Hello! And welcome to our Friday column, Worst of the Week. There’s a lot of nutty stuff that goes on in this industry, so this column is a chance for us at RCRWireless.com to rant and rave about whatever rubs us the wrong way. We hope you enjoy it!

And without further ado:

Those of you with money to burn may have noticed one of your favorite wireless operators had quite the ride on Wall Street the past couple of weeks.

(I will give you 1 second to guess which wireless operator I am most referring to.)

That’s right, I am speaking of Sprint, which if it’s executives are not getting into Twitter spats with other executives, is giving its investors heart palpitations.

For the past several months Sprint’s stock had been trading around the $5 per share level, bolstered by what seemed to be positive news about its ongoing operational performance and expectations that its network issues were finally in the rearview mirror.

However, that enthusiasm seemed to have been forgotten as July began, with Sprint’s stock precipitously sliding to around $4.50 per share, then $4 per share and finally to a new 52-week low of $3.71 per share, before finally bouncing back this week to just under $4 per share.

I will admit that I have given up trying to understand the stock market, believing it’s all controlled by a room full of monkeys on typewriters that in their spare time help me with this column. But, since it seems the country’s entire financial future is increasingly tied to what these monkey are putting out, there must be some sort of importance to these valuations.

Financial analysts have fallen into two camps when it comes to Sprint: those that can’t believe the carrier’s stock has dropped so much, and those that can’t believe Sprint is still a standalone business. (These two sides are also typically either invested heavily in Sprint or not heavily invested in Sprint. Another one of those irritants that makes me mad with the monkeys pulling the strings.)

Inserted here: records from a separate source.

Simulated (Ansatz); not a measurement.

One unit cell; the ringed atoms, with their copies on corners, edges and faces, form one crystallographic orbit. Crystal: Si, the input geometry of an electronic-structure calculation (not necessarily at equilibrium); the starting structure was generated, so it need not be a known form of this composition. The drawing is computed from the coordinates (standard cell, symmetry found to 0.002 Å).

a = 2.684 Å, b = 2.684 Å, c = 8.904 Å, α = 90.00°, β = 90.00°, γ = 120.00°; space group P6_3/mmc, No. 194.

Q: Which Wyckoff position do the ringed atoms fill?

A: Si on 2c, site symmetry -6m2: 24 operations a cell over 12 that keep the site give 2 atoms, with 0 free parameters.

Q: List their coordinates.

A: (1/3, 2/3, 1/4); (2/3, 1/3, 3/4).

Those that can’t believe Sprint’s stock is so low point out that just taking into account the carrier’s spectrum holdings should place a much greater value on Sprint’s overall operations and thus justify a stock price significantly higher than where it sits today. Many of those same people also acquiesce to the notion that concerns regarding Sprint’s ability to turn around its network performance and that current majority owner Softbank’s willingness to continue funding that turn around are legitimate, though perhaps overly hyped, concerns.

But, over hyped or not, investors have obviously given Sprint a very short leash on which to compete with, which unfortunately is a tough way to compete in the current market. (Thanks T-Mobile US!) And, you really can’t blame them. It’s not like Sprint has a strong history of making good network, financial or operational decisions. (Cough … Nextel … cough … WiMAX … cough … Clear Pay.)

Sprint obviously has enough trouble as it is without a roomful of monkeys constantly throwing bananas at it for every decision it makes. I can’t see how it will be possible for Sprint to dig itself out of this mess while at the same time trying to make Wall Street happy.

If Softbank really want’s to turn around Sprint, Masayoshi Son should probably take some of his Alibaba winnings and take Sprint private, especially now as it seems he might be able to do so on the cheap. Otherwise, Sprint’s wild ride on Wall Street will continue to contribute to ailing hearts and provide plenty of fodder for this column.

Thanks for checking out this week’s Worst of the Week column. Here is a quick, but satisfying extra:

–I have always been considered “difficult” when it comes to the whole “G” description of network technologies, just ask my colleagues who I constantly battle with when it comes to what really is “4G.” (I still maintain that we are waiting for a true 4G network to be commercially launched, though the industry’s marketers have obviously decided that day passed years ago. My colleagues think I need to switch to decaf.)

I blame this neurosis on the fact that I came into the industry at a time when 1G was still around, 2G was dominant and 3G was just gaining traction. Who can forget all those wonderful arguments about what technology should be considered 3G waged by the same folks that brought us those wonderful technology wars.

It’s with this background that I find it appalling all the 5G talk that has grown in both din and scope over the past year. I know the guys working behind the scenes on evolving network technologies always need something new to throw their protractors at, and it’s probably good to keep those smart people busy on the next “G” then it would be to have them figure out real problems.

For the most part, I am trying to just brush off this 5G chatter as a necessary evil, and also to keep my focus on the launch of true 4G services. (Who needs more coffee?)

This is all a setup to describe my consternation this week with the near-constant flow of “4.5G” talk coming out of the Mobile World Congress event in Asia.

Look, I know it’s much easier to talk about the technology being worked on by just giving it some random number. But, we all know there will never be a generation of mobile technology that ends with a .5 or .25 or .75. It’s just stupid!

Some tried the same thing when it came to 3G, with various references to HSPA as 3.5G or 3.75G, or with 2G when EDGE was considered 2.5G or 2.75G. End of the day, HSPA was, is and shall always be 3G; same with EDGE being 2G; and the same with nothing ever being 4.5G.

So, let’s cut the crap now before this get’s out of hand, or before I become even more difficult to deal with.